Hyphenated Selves - Immigrated Identities within Education Contexts
Co-published with Savusa
About the book
Professor Saloshna Vandeyar brought together thirteen co-authors to present us with the most stimulating and original case studies of identity formation and negotiation in the contexts of migration and education. Processes in South African, Dutch, American Mexican, Swedish, Brazilian and German schools are scrutinized while immigrant students from very diverse origins such as the Philippines, Turkey, Central and East Africa and Singapore are studied in the way they perceive themselves in the schools and countries they now find themselves in. This excellent compilation will appeal to researchers in the fields of education, anthropology, sociology as well as ethnic and cultural studies. Philip Hermans, Professor of Anthropology, Catholic University of Leuven.

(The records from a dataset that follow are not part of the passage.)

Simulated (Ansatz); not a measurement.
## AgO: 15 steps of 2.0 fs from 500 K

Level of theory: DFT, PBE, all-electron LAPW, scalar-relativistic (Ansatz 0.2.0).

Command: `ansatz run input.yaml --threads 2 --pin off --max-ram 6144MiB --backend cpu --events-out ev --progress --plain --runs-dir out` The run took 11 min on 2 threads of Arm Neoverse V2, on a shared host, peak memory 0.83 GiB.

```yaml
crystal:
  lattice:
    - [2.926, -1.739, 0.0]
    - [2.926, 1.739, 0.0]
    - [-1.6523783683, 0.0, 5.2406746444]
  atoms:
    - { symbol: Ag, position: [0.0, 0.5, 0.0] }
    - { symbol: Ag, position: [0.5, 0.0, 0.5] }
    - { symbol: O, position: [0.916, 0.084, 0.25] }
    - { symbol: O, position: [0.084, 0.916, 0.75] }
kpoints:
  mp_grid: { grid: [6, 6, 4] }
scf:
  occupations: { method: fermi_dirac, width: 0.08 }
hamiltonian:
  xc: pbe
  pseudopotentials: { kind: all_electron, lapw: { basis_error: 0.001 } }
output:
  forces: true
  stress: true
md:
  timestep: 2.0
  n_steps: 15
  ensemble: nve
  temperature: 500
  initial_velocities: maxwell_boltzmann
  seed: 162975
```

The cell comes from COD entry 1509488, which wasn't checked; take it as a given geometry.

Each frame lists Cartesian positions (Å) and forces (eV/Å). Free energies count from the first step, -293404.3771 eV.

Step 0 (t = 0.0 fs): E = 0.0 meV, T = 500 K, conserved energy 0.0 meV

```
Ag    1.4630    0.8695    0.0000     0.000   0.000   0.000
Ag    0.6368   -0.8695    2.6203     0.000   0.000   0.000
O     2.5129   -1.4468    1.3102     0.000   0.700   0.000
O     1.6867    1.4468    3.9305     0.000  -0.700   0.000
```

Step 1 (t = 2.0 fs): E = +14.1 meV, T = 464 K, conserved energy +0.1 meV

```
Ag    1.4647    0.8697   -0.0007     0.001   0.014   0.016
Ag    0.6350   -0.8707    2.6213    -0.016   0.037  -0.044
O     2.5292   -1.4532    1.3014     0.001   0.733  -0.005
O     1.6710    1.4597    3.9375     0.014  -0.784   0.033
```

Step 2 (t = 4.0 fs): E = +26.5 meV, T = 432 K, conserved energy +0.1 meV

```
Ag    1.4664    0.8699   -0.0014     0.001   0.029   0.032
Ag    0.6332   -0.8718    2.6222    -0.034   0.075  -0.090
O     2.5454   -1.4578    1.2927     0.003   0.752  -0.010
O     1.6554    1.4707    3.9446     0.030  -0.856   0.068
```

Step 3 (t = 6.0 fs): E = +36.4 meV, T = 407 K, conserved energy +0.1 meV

This book extends discussions from anthropology, hermeneutics and philosophy into the very real and immediate world of public education. More than that, it speaks to one of the most challenging public policy issues of our times: how to come to terms with ethnic, religious and cultural differences without authoritarian demands for conformity and cohesion. For South Africa the book offers many lessons and points of debates. If nothing else, it insists that we confront the challenges of difference: these are not merely reverberations of apartheid – although they are coloured by it – that can be ignored. They are instead unavoidable by-products of global processes of human movement and cultural transformation. As we recognise these, the authors ask us to think carefully, not only about the institutional and pedagogical tools we employ, but about the fundamental objectives that inform our efforts.